This is the museum’s first large-scale exhibition tracing historical trade links across the Pacific that connected Asia to the Americas and Europe. Featuring over 140 objects spanning the 16th to the 20th centuries, the exhibition allows visitors to discover how the movement of people, goods, and ideas through the Philippines and Mexico created a distinctive cultural and artistic heritage that was shared between seemingly distant regions. Looking at Manila as a precursor of Singapore, the exhibition also reflects on the unique qualities of the blended society and highlights the impact and importance of port cities on global affairs.

The Manila Acapulco Trade

The Manila Acapulco trade began early in the era of exploration and early globalisation through trade, bringing new contacts along with the exchange of cultures and ideas. Dennis Carr writes in the catalogue Made in the Americas (MFA, 2015) that within decades after the Spanish conquest, Mexico had become a hub of global commerce, working as a linchpin between Asia and Europe in the early 16th century. This early Asian trade greatly helped the colonial Americas to flourish, producing an extraordinary array of goods for its citizens to enjoy. It allowed the elite and merchants to surround themselves with a mix of exotic goods alongside European decorations to show their status and power’. The goods originating from Asian ports were imported in enormous quantities by Spanish and Portuguese traders. As Carr cites, ‘By 1770 some 70 percent of household inventories in Boston recorded some type of imported porcelain’.

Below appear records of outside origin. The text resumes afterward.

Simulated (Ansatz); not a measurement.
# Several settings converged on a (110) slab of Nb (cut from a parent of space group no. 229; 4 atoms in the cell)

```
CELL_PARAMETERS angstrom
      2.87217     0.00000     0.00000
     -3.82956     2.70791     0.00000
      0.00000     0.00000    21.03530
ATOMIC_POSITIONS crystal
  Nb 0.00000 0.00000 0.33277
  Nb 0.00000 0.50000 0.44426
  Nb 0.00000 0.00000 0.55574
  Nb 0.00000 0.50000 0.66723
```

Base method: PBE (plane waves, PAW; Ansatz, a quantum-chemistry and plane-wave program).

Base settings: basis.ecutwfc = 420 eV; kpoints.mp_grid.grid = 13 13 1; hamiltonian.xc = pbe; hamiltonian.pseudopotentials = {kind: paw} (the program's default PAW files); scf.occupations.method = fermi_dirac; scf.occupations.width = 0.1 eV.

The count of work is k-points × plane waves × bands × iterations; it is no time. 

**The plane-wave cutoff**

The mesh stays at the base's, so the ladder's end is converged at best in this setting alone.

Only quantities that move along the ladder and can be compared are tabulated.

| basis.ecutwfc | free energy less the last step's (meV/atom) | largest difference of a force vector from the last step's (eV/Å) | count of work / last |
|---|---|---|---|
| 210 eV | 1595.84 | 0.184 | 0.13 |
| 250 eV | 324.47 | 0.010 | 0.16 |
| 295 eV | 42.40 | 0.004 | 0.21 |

Spanish Ships Bound for The Philippines

In 1565, the first Spanish ships sailed from the recently founded colony of the Philippines bound for Acapulco on the Pacific coast in Mexico. More were to follow and by 1573 regular trade commenced with the two port cities, establishing the route that would be known as Galéon de Manila or Nao de China, with the ships sailing annually with the trade winds. This trade would last almost 250 years. For the Spanish, Manila provided a gateway into the regional trading networks of East and Southeast Asian, a market that was first dominated by Dutch and Portuguese traders and the by the British East India Company in the 17th century. From the port of Acapulco goods were shipped overland to Mexico City where they were traded and either consumed by the domestic market or sent onwards to the east-coast port of Veracruz, bound for Spain, or transported inland to the Spanish Viceroyalty of Peru.

Views of Manila

In the exhibition exploring the Manila Galleon trade, a 17th-century chest from the Philippines depicting a view of Manila, reflects this early trade. The travelling chest conserves one of the oldest extant view of the city, showing its walled town facing the sea and land, surrounded by water – the mouth of the Pasig River. The early city had three bastions at the major corners of the town and shows densely clustered houses and churches that had been established on the opposite banks of the river. Many stylistic details seem to link to the probability that it was by a Chinese painter, perhaps living in Manila. Figures in Ming-dynasty clothing stroll about a plaza (seen on the lower right), while some are on horseback accompanied by attendants holding parasols, and Chinese ships are depicted floating in the habour. To add to the Chinese connection, an area of thatched roof houses at the end of the waterway is labelled Parian de los Sangleyes, referring to the market quarter where the Chinese (sangleys) were forced to live.

Chinese Export Porcelains

Chinese export porcelains also had a sizeable market in Mexico. The Portuguese were the first Europeans to order specific pieces from China and most of them were decorated in a rich blue with both royal and Catholic imagery. During this same late 16th-century period, the Spanish also began to commission porcelains from China, including some destined specifically for Mexico. Their international route of trade started in Canton and continued to Manila, Acapulco, Mexico City, Vera Cruz, Cartagena, Havana, and home to Cadiz.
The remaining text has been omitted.